The Tax Day Tea Parties inspired and energized conservatives across the country last week, but the response to the events from the media and Democrat partisans was perhaps the most interesting thing to watch.

When people turned out all over the country in the thousands to attend tea parties, Obama followers, especially those in the media, were shocked and bewildered, and it showed. The obvious explanation -- that many average, everyday Americans were not thrilled with the "change" they were getting from the new administration -- was not something those in the media or Obama supporters were willing to accept.
Instead we heard about how the estimated 500,000 or more people attending the 800 or so tea parties did not attend of their own free will as grass roots activists. One explanation from critics was that the protests were from "fake" grassroots. We were to believe those people didn't take time off from work and show up in the rain on their own. No. Fox News did it all. Fox somehow has enough control over those people to cause them, against their otherwise free will, to go to the trouble to interrupt their normal activities, make signs, pack up the kids and their diaper bags and strollers, travel to their nearest tea party site, find a parking space, walk to the protest area and raise their signs and their voices.
Most reporters evidently had trouble reading the signs being held up at the protests because they told their viewers the focus of the tea parties was on paying taxes. Some of the reporters even went so far as to point out to protesters that they should not be unhappy with their taxes because the new president was giving them tax cuts. If they had read the signs, they would have known that was not the point of the protests.
There were some protesters complaining that Obama nominees had evaded taxes, while average citizens paid theirs, but the focus was not so much on the amount of taxes paid, but rather how they were being spent in a reckless, foolish fashion and at an unprecedented rate, tripling the deficit with thousands of earmarks and tons of pork. Tea party protesters held signs railing against politicians who signed onto a huge spending bill they didn't bother to read and that they rushed to be voted on before anyone else had time to read it either. They also complained that the enormous debt being passed on to their children and grandchildren would result in an oppressive tax burden future generations would be forced to manage.
Tea party protesters also complained about the government taking over private enterprise -- determining the salaries of privately employed individuals, demanding resignations from US executives and even getting into the business of guaranteeing automobile warranties.

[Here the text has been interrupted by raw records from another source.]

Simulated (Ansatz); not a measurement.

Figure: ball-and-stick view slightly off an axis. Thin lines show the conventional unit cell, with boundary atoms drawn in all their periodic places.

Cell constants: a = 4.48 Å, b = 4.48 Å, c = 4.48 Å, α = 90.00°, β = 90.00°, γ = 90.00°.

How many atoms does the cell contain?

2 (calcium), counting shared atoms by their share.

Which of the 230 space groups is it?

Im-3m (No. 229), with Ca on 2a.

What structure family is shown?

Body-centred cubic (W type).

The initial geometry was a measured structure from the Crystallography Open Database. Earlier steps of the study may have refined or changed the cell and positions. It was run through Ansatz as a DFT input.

All those in the media had to do was read a few of the signs to "get it." The complaints were pretty straight forward: Stop the spending. Get out of our business. Let us keep more of the money we make. Stop the bailouts. For some reason such common sense concerns were beyond the comprehension of most of those reporting on the events.
In addition to reporters of the tea party story claiming the events were not grass roots because they were organized by Fox News, and most of the reporters not correctly reporting the subject of the protests, a few television journalists and pseudo-journalists, felt the need to disparage the protesters with nasty jokes about "teabagging," a reference to a slang term for a particular sex act.